As to Union Proposal 2, we find that the Employer has not met its statutory burden because the record does not support a finding that the proposed CWS is likely to diminish service to the public or reduce productivity. Under Union Proposal 2, UNICOR operations would continue during all 10 days of the pay period, thereby avoiding the major defect identified above in connection with Union Proposal 1. Equally significant, in our view, are the existence of successful CWSs at the Allenwood UNICOR, and two other UNICOR facilities, which appear to have been approved by the BOP’s Office of General Counsel. In this regard, the Employer has not convincingly distinguished its circumstances from those at Allenwood, where a CWS similar to Union Proposal 2 currently is in effect. Moreover, many of its arguments seem to confuse administrative burdensomeness, which Union Proposal 2 would undoubtedly cause if implemented without further refinement, with the higher standard of adverse agency impact. For instance, we believe that the exercise of managerial discretion in regulating leave use and training schedules could ensure staffing does not fall to the critically low levels upon which the Employer’s direst predictions appear to be premised. As to the staffing of non-UNICOR posts, the Employer has not attempted to explain why these duties could not be performed by others when UNICOR employees are unavailable. Furthermore, the record supports the conclusion that there are ways to address the Employer’s numerous concerns pertaining to inmates’ schedules and their access to various support activities at the institution if the parties are willing to make adjustments so that the probability of a successful CWS is increased.

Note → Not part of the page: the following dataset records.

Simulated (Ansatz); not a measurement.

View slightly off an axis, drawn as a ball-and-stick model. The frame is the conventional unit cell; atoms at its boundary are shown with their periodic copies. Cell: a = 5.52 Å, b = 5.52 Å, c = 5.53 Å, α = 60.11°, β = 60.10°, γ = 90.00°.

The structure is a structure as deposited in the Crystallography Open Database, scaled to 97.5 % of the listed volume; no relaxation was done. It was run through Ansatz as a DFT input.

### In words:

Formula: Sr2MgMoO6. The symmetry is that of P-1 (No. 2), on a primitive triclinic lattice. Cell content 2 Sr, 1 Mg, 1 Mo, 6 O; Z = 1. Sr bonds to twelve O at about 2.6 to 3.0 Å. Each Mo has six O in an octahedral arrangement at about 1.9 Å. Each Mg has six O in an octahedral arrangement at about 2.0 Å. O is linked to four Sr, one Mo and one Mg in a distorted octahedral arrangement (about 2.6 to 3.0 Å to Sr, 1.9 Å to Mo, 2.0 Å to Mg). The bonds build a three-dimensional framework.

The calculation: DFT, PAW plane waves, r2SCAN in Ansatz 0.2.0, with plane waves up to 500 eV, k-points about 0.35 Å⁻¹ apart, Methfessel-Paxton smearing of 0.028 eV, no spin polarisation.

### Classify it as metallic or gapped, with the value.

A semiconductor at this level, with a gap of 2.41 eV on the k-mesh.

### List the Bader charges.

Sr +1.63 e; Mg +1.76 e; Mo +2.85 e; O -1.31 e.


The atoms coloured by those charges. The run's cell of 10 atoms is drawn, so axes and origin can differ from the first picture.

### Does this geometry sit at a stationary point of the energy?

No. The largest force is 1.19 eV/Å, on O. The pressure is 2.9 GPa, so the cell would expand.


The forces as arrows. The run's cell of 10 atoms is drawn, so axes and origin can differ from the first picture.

We reach the same conclusion regarding the Employer’s prediction that the implementation of Union Proposal 2 would result in annual productivity losses amounting to $62,400. Given the many variables affecting productivity at the facility, without actual experience under a CWS the projected losses cannot be viewed as anything more than speculative. Nor has the Employer refuted the Union’s contention that employees can still be productive, for example, by conducting work area searches, doing paperwork, or attending production meetings, even if inmates are not present.
Because we find that the Employer has not met its burden of showing that Union Proposal 2 is likely to cause an adverse agency impact, we are constrained by the legislative history of the Act to order the parties to return to the bargaining table for additional negotiations. This is done with some trepidation, as our experience suggests that the parties have difficulty engaging in collaborative problem solving. As indicated above, the Employer has raised some legitimate concerns that, though not rising to the level of demonstrating adverse agency impact, nevertheless will have to be addressed during subsequent negotiations if the parties are to avoid another impasse over this matter, this time under the Federal Service Labor-Management Relations Statute. The Union, on the other hand, has provided convincing evidence that affected unit employees solidly support CWS and would do everything in their power to make it work. Both sides are urged to move beyond narrow considerations of their rights under the Act(12) and focus on understanding and accommodating one another’s legitimate interests so that a voluntary settlement may be achieved.
ORDER
Pursuant to the authority vested in it by section 6131 (c) of the Federal Employees Flexible and Compressed Work Schedules Act, the Federal Service Impasses Panel, under section 2472.11(a)(1) of its regulations, hereby orders the Union to withdraw proposal 1 and under § 2472.11(b) of its regulations, hereby orders the parties to negotiate over Union Proposal 2.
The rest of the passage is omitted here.